Bishops of Kansas issue statement in support of adoption protection

The leaders of the Catholic Church in the State of Kansas issued a statement in Topeka in support of the Adoption Protection Act Tuesday, March 20.
The legislation would protect Catholic and other faith-based adoption agencies – without interfering with anyone’s right to adopt.
“Seven states have laws like the legislation before you,” they said in the statement submitted as written testimony to Kansas lawmakers. “None of those laws have taken away anyone’s legal right to adopt. Rather, they have simply ensured that faith-based providers can continue to serve their communities in accordance with their religious principles.”
The legislation does not affect Catholic Charities in Wichita, which no longer has an adoption ministry.
The bishops of the dioceses of Wichita, Dodge City, Kansas City, and the administrator of the Diocese of Salina, said in the statement that it was disappointing the legislation was necessary.
“In recent years, government agencies have forced Catholic Charities to close their adoption ministries in Boston, Washington, D.C., Illinois, and San Francisco because of their policy of placing children only in homes with a married mother and father,” they said, adding that Catholic Charities’ adoption ministry in Boston was one of the oldest in the country and had a strong reputation for being able to place hard-to-place children, such as older children or special needs children.
“Faith-based providers often specialize in handling challenging situations, so to lose their expertise would be a blow to the children and families they serve. Nonetheless, these other jurisdictions forced their closure. We do not want such a scenario to ever occur in Kansas,” the bishops said.
The statement said the climate of “fear and uncertainty” created by litigious groups hostile to faith-based adoption providers does not increase access for anyone.
“However, were the state to pass these protections, it is altogether likely that faith-based providers would increase their services,” they said. “By having a diversity of providers operating in Kansas, we can maximize the number of children and families served. A diverse society should welcome a diversity of perspectives among adoption providers.”
The statement points out that the rights of birthmothers and adoptive parents should not be forgotten in their consideration of the legislation.
“It often happens that a birthmother wants her child to be raised in a home that shares her faith,” the statement says.
“Political activists who do not agree with her religious beliefs should not be able to stand in the door and thwart her wishes. Sometimes a birthmother’s decision to place her child for adoption is based on her desire for the child to have the benefit of a mother and a father, something she may not be able to provide at that moment in her life. Such extraordinary selflessness should command society’s awe and support.”

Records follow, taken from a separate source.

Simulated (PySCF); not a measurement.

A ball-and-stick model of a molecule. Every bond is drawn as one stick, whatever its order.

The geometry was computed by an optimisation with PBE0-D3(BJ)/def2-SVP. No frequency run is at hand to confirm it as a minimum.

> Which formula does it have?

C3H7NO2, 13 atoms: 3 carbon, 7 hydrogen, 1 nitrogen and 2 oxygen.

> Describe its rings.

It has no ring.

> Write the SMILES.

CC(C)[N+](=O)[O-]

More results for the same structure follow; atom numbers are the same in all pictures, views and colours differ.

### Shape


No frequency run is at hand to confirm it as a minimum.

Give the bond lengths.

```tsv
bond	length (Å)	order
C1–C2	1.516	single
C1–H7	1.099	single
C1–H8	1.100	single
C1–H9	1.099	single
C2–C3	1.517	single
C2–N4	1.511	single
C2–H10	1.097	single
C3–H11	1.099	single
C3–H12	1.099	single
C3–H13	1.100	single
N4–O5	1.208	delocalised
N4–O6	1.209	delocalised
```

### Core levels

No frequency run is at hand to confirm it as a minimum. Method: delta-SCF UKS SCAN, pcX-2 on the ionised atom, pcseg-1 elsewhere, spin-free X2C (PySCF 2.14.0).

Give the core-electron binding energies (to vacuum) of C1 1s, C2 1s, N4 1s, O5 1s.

The bishops said adoptive parents might wish to work with faith-based providers for a variety of reasons and that the government should not deny that choice.
“That fact that faith-based providers may operate according to religious criteria that not everyone agrees with should be expected in a diverse society. Under the criteria employed by Catholic Charities, we, the Catholic bishops of Kansas are not eligible to adopt children. We can assure you that this is not because Catholic Charities bears any ill will against bishops.
The statement says that if opponents to the legislation are successful, America will become a place where even Mother Teresa would be forbidden from carrying out her adoption ministry. “That is anything but tolerance,” they said.
Signing the statement were:
+ The Most Rev. Joseph F. Naumann, archbishop of Kansas City in Kansas
+ The Most Rev. John B. Brungardt, bishop of Dodge City
+ The Most Rev. Carl A. Kemme, bishop of Wichita
+ The Very Rev. Francis E. Coady, diocesan administrator of the Diocese of Salina
Editor’s note: The Kansas Senate passed the Adoption Protection Act 23-12 Thursday, March 29, but the House voted it down 58-64 just a few hours later. The bill now goes to a conference committee for negotiations.